Ms. Le Pen is on record for wanting a French exit from the euro. Not only that, her economic policies have a heavily mercantilistic slant and appear to be oriented along the lines of the “economic autarky” so beloved by nationalist parties throughout history. Among Europe’s “protest parties”, only UKIP in the UK seems to unequivocally support free market principles and free trade – but the UK is not directly relevant for the euro. France’s 10 year government bond currently yields a mere 0.55%, an all time low. In Spain, 10 year yields are just below 1.35%, likewise an all time low. Investors are extremely complacent and are evidently counting on the ECB taking these bonds off their hands regardless of how absurdly they are priced.

 

10 yr. franceFrance, 10 year government bond yield – at 0.55%, it reminds one of Japan – click to enlarge.

 

It remains to be seen if this complacency will continue to prevail after Syriza’s victory. That seems actually unlikely, especially if the trends evident in voter polls elsewhere in Europe continue.

 

marine_au_ze_nith1Waiting in the wings in France: Marine Le Pen, leader of the Front National

Photo credit: Martin Bureau/AFP

 

The yields on euro area government bonds are of course reflecting the recent collapse in inflation expectations as well. They are probably also indicative of continued distrust of the banking system, as big depositors run the risk of being “bailed in” from 2016 onward in the event of bank failures (in some countries already from 2015) as a result of the EU’s Bank Recovery and Resolution Directive. There is also a sizable element of speculation in the bond markets and banks have a strong incentive to hold government bonds as they aren’t required to set any capital aside for these holdings (according to Basel III regulations, government bonds are considered “risk free”). Lastly, banks also need to hold a certain inventory of government bonds because they need them as collateral in repo transactions.
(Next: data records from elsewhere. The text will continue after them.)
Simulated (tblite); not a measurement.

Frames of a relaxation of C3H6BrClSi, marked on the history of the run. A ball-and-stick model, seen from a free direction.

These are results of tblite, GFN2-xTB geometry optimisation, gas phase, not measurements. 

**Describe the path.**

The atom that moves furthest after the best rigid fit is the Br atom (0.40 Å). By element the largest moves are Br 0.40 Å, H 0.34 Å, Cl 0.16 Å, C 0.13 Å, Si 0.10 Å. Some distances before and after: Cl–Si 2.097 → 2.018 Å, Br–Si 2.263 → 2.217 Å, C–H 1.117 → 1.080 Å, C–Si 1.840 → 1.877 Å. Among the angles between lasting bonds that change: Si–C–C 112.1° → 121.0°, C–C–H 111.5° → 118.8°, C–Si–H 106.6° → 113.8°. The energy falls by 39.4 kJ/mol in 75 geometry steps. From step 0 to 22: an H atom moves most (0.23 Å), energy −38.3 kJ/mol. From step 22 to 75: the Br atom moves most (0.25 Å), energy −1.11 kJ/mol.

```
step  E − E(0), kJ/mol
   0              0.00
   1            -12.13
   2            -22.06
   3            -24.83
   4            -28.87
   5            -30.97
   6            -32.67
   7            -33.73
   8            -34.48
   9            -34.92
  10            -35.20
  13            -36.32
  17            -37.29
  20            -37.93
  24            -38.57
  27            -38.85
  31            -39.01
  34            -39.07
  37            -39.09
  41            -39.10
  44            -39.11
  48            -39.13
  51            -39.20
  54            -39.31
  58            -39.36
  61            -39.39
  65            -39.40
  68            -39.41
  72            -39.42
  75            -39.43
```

Nevertheless, it is clear that no risk premium whatsoever is imbedded in euro area government bonds at this juncture (Greek bonds are an exception) – in spite of the fact that the debt situation of almost all European governments has continued to worsen. So far, only Germany has managed to lower its debt-to-GDP ratio slightly. Even in the face of the ECB’s sovereign bond QE announcement this seems extraordinarily nonchalant.

 

Conclusion:

It has long been obvious that the euro area’s economic downturn would eventually result in voters kicking out established parties in some of the countries worst affected by the bust and the austerity policies imposed by the EU and trying their luck with different snake oil salesmen. We’d be enthusiastic about this development, if not for the fact that a great many of the parties attracting the protest vote are either Marxists or extreme nationalists.

Market participants have so far shown unbridled faith in central banks, and risk premiums for risk assets have collapsed to unprecedented levels (neither stocks nor bonds have ever been more overvalued in Europe than they are now).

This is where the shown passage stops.